Strong notes of colonial English echoed through the classroom. Perhaps in the same style of English that had converted his Brahman father into a Christian. I wonder if his teaching voice resembled the style of the missionaries who coaxed many on the island of Ceylon.
“A key idea throughout A Passage to India is the philosophical principle of Dialectics…”
To a platoon of schoolboys in navy uniforms and high black socks, a word like Dialectics was just another word. A drop in an ocean of abstraction we had encountered that day. It vortexed in our minds in a whirlpool of words like chirality, respiration, differentiation, lâcheté.
“Dialectics is when you realise the higher truth among a set of seeming contradictory opposites.”
There was a cadence and conviction with which Dr. Richards spoke. There was spirit in his words. For a 16-year-old, an encounter with words that held the gravitas of philosophy was rare. The word hung in the air with the allure of a magic trick: thick with drama and complicit with fascination.
“Let me give you an example: consider Love. There is Romance in Love. And there is Lust in Love. These two aspects can sometimes seem in tension. However, the higher truth is the principle that can unite these opposites. To engage these opposites in a dialectical relationship is to realise the higher truth…”
……
When I first met the concept a decade ago, Dialectics was a fancy throw in for an English Literature essay. Since then, I have found it an extremely valuable way to look at the world and engage with ideas.
Dialectical Thinking is a descent into the grey. It is in the greyness, between the absolute black and the ethereal white. An ocean of greyness underneath which I have found juts of coral I can stick to like a plankton. It represents to me a willingness to play with opposites and contradictions under the intention of realising potentially hidden truths. The pieces I write here, whether tremors of poetry, feigns at fiction, or wisdoms from the soapbox, carry the same spirit of what caught my attention in Dr. Richards’ English class.

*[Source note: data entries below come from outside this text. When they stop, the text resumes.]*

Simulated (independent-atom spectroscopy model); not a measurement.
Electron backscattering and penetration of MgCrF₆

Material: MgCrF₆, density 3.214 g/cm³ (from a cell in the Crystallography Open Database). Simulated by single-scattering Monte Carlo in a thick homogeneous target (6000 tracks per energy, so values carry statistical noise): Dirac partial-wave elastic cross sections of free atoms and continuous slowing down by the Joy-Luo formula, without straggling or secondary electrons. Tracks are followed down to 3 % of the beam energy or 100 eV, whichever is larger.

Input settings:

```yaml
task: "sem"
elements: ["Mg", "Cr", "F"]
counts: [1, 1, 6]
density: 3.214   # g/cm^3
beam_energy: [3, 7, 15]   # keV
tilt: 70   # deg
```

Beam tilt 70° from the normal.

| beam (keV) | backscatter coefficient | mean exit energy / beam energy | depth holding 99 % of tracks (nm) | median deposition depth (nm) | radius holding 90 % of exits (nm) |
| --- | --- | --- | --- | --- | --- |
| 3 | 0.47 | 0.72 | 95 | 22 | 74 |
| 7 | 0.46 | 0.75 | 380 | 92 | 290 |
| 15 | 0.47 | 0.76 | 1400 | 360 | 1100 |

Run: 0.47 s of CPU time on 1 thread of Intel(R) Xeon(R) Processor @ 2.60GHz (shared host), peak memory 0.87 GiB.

The ocean of grey reflects patches of clouds and blue skies. I have tried to cast them here onto a canvas of words. I don’t know what lurks in the ocean of grey. But I do know whatever emerges is from a place of authenticity. At the minimum, my hope is I will continue to cultivate and curate this space as I cultivate and curate my world. At the maximum, my hope is that these words may help, or encourage, or connect with someone else. Perhaps grant people a coral refuge with enough plankton so to not feel lonely in this world of “black” and “white”.